Varjo’s dual-resolution VR and AR headsets just got crisper and cheaper – The Verge

Virtual reality company Varjo, known for its unusual dual-resolution displays, has a new generation of virtual and augmented reality headsets. It’s promising even higher resolution, a wider field of view, and AR with advanced depth mapping.

Varjo’s PC-tethered VR-3 and XR-3 both have some of the sharpest screens you’ll find in VR and AR. The headsets use two panels for each eye: a small 1920 x 1920 display in the center of your vision, and a 2880 x 2720 panel for the rest of the screen. That produces an extremely clear image when you’re looking straight ahead and a more standard (albeit still high) VR resolution for your peripheral vision. Earlier Varjo devices used the same strategy with lower-resolution panels; the VR-1 and VR-2 from 2019, for instance, had a 1920 x 1080 inner panel and a 1440 x 1600 display.

The original Varjo screen (which it calls a “bionic display”) had a relatively narrow, boxy field of view, but the VR-3 and XR-3 have expanded that to offer a 115-degree horizontal FOV. That’s higher than the fairly expansive Valve Index and substantially bigger than lower-end consumer headsets. (These headsets typically have closer to 110 degrees of diagonal FOV, which translates into 100 degrees or less horizontal.)

The XR-3 and VR-3 use the same screen, and both feature hand and eye tracking, as well as the same 90Hz refresh rate. But the XR-3 also includes cameras and LIDAR sensors that turn it into an AR headset by combining virtual objects with a passthrough video feed. That makes the XR-3 somewhat heavier than the VR-3, at 594 grams compared to 558 grams, plus the weight of a headband that’s supposed to evenly and comfortably distribute that weight. (The recent Oculus Quest 2, a totally self-contained device, weighs 503 grams altogether.)
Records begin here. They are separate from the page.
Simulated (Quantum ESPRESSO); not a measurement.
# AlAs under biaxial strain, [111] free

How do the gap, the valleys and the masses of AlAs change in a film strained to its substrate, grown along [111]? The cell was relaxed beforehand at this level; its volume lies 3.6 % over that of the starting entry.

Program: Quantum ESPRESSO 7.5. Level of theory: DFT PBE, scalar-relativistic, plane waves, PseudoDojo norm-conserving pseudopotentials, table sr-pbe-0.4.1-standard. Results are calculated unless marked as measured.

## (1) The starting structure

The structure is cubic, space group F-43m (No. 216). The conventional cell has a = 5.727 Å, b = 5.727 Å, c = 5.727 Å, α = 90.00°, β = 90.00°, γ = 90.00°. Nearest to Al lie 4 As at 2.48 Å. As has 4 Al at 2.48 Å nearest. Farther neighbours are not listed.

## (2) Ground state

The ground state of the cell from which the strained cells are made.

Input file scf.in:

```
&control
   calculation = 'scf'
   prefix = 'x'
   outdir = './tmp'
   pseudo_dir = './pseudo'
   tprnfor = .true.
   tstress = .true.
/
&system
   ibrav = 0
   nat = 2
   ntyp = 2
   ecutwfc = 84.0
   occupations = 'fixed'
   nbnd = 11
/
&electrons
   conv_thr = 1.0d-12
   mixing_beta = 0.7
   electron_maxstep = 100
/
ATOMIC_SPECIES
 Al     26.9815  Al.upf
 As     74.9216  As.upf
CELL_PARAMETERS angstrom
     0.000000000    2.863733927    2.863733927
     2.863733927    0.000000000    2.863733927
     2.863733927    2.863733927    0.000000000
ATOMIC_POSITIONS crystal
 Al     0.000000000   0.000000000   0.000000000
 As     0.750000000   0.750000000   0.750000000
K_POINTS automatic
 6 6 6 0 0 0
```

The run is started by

Varjo’s passthrough AR approach produces a much bulkier product than AR glasses like the Microsoft HoloLens, which project light through a pair of transparent glasses onto the real world. But it also creates much more solid-looking virtual objects, similar to the AR images you’d find on phones and tablets. LIDAR — which Apple incorporated into its 2020 iPad Pro — helps the headset more accurately map the outside world. You might still get some obvious “tells,” like virtual objects’ lighting not matching that of a real room. But better mapping means that physical objects can realistically occlude virtual ones, for instance.

Varjo still isn’t pitching its headsets to consumers. The XR-3 costs $5,495 and requires a one-year $1,495 Varjo software support subscription. The VR-3 costs $3,195 and requires a similar $795 subscription. But that’s still a major cut from the $9,995 XR-1 and the $4,995 VR-2. The goal is a headset that more businesses and other organizations can afford. The higher resolution, meanwhile, could help with specific use cases. The VR-3 and XR-3’s crisper peripheral vision means that pilots-in-training can glance around at a virtual cockpit and get a clear image, for instance — mimicking how they’d act while flying a real plane. Varjo also promises better color accuracy with the XR-3 cameras, so doctors could get a better look at something like a rash while holding telemedicine sessions.

The VR-1, VR-2, and XR-1 were announced and released within months of each other, and the VR-3 and XR-3 are being released roughly a year later. Varjo doesn’t expect to keep up this tight hardware release cycle. With the screen resolution boost, higher field of view, and other features in place, it’s going to focus on scaling up deliveries and improving performance via software tweaks.

The XR-3 and VR-3 are both available for purchase today, and shipments will start in early 2021.